ANNAPOLIS, Md. (AP) — Maryland’s Democratic leaders outlined their proposals for boosting construction and jobs before a panel Thursday, while Republicans criticized tax proposals and slow-movement on allowing drilling in western Maryland’s Marcellus Shale.

Senate President Thomas V. Mike Miller also emphasized that a sales tax increase floated by Gov. Martin O’Malley on the first day of the legislative session doesn’t have legs.

“It’s not happening, folks,” Miller, D-Calvert, told the Maryland Economic Development Association in Annapolis on the second day of the state’s 90-day legislative session.

However, Miller said he hoped a gas tax increase would be approved to help pay for transportation infrastructure, noting the tax hasn’t been raised since 1992.

But Sen. E.J. Pipkin, R-Cecil, said the state simply isn’t spending the money it already has for transportation effectively.

“Before we turn around and ask citizens to write a check for more, we need to talk about how we currently spend our dollars,” Pipkin said.

The Senate minority leader also criticized a lengthy process outlined by the O’Malley administration to allow drilling in the Marcellus Shale. He noted that a final report with findings and recommendations relating to the impact of drilling isn’t due until 2014.

“We have companies that want to put $10, $20, $30 billion — that’s right, billion dollars — in western Maryland and this administration hasn’t moved,” Pipkin said. “We are not creating those jobs.”

O’Malley has underscored that he wants to be cautious due to concerns that the hydraulic fracturing process used to drill for natural gas in the geological formation has had serious environmental and health implications in other states.

House Speaker Michael Busch, D-Anne Arundel, emphasized a strong push the governor and the legislature will be making to invest in infrastructure. He noted O’Malley’s announcement that week that he is steering $370 million into school construction as an example.

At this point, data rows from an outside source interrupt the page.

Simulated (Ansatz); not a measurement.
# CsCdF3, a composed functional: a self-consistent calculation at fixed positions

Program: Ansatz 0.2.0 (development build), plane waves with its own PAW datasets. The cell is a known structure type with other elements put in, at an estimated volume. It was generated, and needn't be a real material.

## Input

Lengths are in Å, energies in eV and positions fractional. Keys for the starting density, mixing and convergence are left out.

“That $370 million will leverage $500 million of local money,” Busch said. “That’s 11,000 construction jobs. The construction industry is down 20 percent. Labor costs are low. The interest rates are going to be as low as they’re ever going to be — 3 and a half, 4 percent — and each one those schools provides a community benefit.”

Delegate Anthony O’Donnell, R-Calvert, pointed to how Maryland approved a $9.5 million grant to keep Bechtel Power Corp. from moving out of Frederick.

“We’re threatened by policies that drive job creation and economic development out of the state and some people minimize that,” O’Donnell said. “They say it’s not happening. I’m here to tell you it is happening.”